A number of UB athletes, such as football players Branden Oliver (left) and Carlos Lammons, participated in a chicken wing eating contest during halftime of a men’s basketball game in 2012. Eating copious wings, however, is an anomaly for most athletes; UB’s athletic department strives to give them the nutritional food they need to perform at the best of their ability.


In 1970, there was one player in the NFL over 300 pounds. Today, there are 360 linemen well over that benchmark. Being an offensive or defensive lineman is one of the few jobs in the world where a 300-pound man could be considered undersized.

This trend has also spread to the collegiate ranks, which leaves university athletic programs with the task of feeding young men who eat far more than the average human. And the Bulls’ offensive line is no exception.
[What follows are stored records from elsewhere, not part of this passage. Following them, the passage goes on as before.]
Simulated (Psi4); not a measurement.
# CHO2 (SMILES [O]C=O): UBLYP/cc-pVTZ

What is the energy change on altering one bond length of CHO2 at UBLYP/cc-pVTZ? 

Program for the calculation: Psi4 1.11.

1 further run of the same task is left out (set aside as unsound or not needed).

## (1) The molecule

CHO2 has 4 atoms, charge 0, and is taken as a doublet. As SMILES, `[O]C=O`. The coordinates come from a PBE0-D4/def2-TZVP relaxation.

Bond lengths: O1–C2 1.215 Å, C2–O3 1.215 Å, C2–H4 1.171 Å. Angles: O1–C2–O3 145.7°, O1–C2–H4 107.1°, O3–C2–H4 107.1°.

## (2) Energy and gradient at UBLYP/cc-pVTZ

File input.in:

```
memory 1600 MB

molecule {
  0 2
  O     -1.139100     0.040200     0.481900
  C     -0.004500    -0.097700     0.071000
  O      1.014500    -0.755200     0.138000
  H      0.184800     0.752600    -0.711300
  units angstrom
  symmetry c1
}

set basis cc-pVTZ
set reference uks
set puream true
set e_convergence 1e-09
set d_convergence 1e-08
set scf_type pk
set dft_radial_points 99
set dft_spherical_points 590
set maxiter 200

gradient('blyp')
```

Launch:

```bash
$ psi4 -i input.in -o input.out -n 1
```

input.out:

At 326 pounds, senior Jasen Carlson was the largest lineman for the football team in 2013.

“We budget for [food] as we would for team socks, hats and shoes,” said Deputy Director of Athletics Allen Greene.

Collegiate level offensive linemen eat roughly 4,000 to 6,000 calories a day, according to ESPN. A rigorous and often overwhelming diet must be implemented for these student-athletes in order to maintain ideal physicality.

“The university has a nutritionist that we use as a resource,” Greene said. “We as the department do not employ a nutritionist for the athletics department, and it is the student’s responsibility to pursue the nutritionist’s services.”

Carlson and senior wide receiver Fred Lee said they have no knowledge of these resources.

“I think the school should invest in a nutritionist for every sports team,” Lee said.

Greene is responsible for the day-to-day operations of the department – approval for travel, budget expenses and keeping the university’s athletic facilities up to date. The department designates an operations budget for each sport at UB, which is constructed and implemented at the beginning of every semester, to designate spending for food costs and travel expenses.

Every sport is provided funds for student athletic scholarships as part of its operations budget. Scholarships include a stipend of sorts for each player to spend on food and nutritional supplements.

Buddy Morris, the football team’s strength and conditioning coach, and Paul Bittar, the director of football operations, provide the football players with diet and exercise regimes.

The player is ultimately in control of how he decides to spend his stipend, which is equivalent to the “Any 19” meal plan – which provides students with 19 meals to use from Saturday to Friday. This stipend is relayed to student athletes via a personal direct deposit account and consists of three separate payment periods per semester.

Although the exact number changes every year due to changes in the meal plan costs, each payment ranges between $1,800 and $1,900. If the student decides to live off campus, then a combined figure will be included in the stipend to cover living expenses, which are equivalent to a double sized dorm room. In order to qualify for this option, the student athlete must show proof of residency, as well as access to a vehicle.

Buddy Morris will be faced with the task of evaluating and improving the skills and physical fitness of the entire UB football team. At the beginning of the season, Morris will conduct body mass index exams and strength and conditioning tests on each player to determine their level of physicality. Each player will receive a yellow, green or red card at the end of the assessment. A yellow card indicates ideal weight, green card indicates that the player needs to gain weight, and a red card means the player needs to lose weight. Diet and nutrition suggestions are distributed to each player along with their color indicated card encouraging players to eat these particular foods in order to maintain or adjust their weight.

Every player is encouraged to conduct a different diet regime depending on his position and target fitness level. An offensive lineman, for example, will usually be encouraged to eat as much as possible to maintain or gain a high body weight.

“I try to eat roughly 4,000 calories a day,” Carlson said. “We all work out several hours a day, so it is important to replace those calories lost through exercising.”

A wide receiver needs to adjust his diet in order to achieve elite endurance, stamina and a low body mass index. Lee has had four years to perfect his diet into a precise science.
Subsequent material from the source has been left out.